We are used to thinking of instability in states as being located primarily in the global South. It is about those regions that pundits and politicians in the global North speak of “failed states” in which there are “civil wars.” Life is very uncertain for the inhabitants of these regions. There is massive displacement of populations and efforts to flee these regions to “safer” parts of the world. These safer parts are supposed to have more jobs and higher standards of living.
In particular, the United States has been seen as the migratory goal of a very large percentage of the world’s population. This was once largely true. In the period that ran roughly from 1945 to 1970, the United States was the hegemonic power in the world-system in which life was indeed better economically and socially for its inhabitants.
And while the frontiers for immigrants were not exactly open, those migrants who managed to arrive in one way or another were by and large content with what they regarded as their good fortune. And others from the countries of origin of the successful immigrants kept trying to follow in their footsteps. In this period, there was very little emigration from the United States other than on a temporary basis to take very well-paying employment as economic, political, or military mercenaries.

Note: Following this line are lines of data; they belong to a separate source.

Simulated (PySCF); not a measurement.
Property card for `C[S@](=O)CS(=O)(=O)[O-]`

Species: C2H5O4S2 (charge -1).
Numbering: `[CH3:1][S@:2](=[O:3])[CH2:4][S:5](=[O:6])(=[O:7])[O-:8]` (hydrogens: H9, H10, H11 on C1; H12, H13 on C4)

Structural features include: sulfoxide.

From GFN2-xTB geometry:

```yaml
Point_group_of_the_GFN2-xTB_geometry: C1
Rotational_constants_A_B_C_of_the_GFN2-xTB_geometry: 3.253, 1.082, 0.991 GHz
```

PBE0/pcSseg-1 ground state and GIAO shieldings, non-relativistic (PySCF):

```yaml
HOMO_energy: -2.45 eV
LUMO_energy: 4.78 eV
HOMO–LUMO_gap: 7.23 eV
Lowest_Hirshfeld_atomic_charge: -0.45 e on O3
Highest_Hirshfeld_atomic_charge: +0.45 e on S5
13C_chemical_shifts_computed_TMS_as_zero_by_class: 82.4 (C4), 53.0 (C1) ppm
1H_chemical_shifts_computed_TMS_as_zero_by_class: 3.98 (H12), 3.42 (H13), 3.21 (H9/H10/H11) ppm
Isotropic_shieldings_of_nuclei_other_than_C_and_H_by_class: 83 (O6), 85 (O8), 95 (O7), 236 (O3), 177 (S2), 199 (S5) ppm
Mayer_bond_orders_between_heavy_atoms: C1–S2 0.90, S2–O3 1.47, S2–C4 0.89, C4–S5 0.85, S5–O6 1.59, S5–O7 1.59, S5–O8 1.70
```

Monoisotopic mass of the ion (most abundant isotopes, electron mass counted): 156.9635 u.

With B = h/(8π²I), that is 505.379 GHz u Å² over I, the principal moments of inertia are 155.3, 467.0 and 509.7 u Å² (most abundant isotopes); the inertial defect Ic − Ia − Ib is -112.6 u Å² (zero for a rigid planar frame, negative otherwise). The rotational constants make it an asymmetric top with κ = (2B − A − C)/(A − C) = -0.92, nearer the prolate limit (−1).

This golden era of U.S. dominance of the world-system began to come undone circa 1970 and has been unraveling ever since, and increasingly. What are the signs of this? There are many, some of them within the United States itself and some of them in changing attitudes of the rest of the world towards the United States.
In the United States, we are now living through a presidential campaign that almost everyone speaks of as unusual and transformational. There are a very large number of voters who have been mobilizing against the “Establishment,” many of them entering the voting process for the first time. In the Republican primary process, Donald J. Trump has built his search for the nomination precisely on riding the wave of such discontent, indeed by fanning the discontent. He seems to have succeeded, despite all the efforts of what might be thought of as “traditional” Republicans.
In the Democratic Party, the story is similar but not identical. A previously obscure Senator, Bernie Sanders, has been able to ride a discontent verbalized on a more left-wing rhetoric and, as of June 2016, has been conducting a very impressive campaign against the one-time supposedly unchallengeable candidature of Hillary Clinton. While it doesn’t seem he will get the nomination, he has forced Clinton (and the Democratic Party) much further left than seemed possible a few short months ago. And Sanders did this without ever having stood for election before as a Democrat.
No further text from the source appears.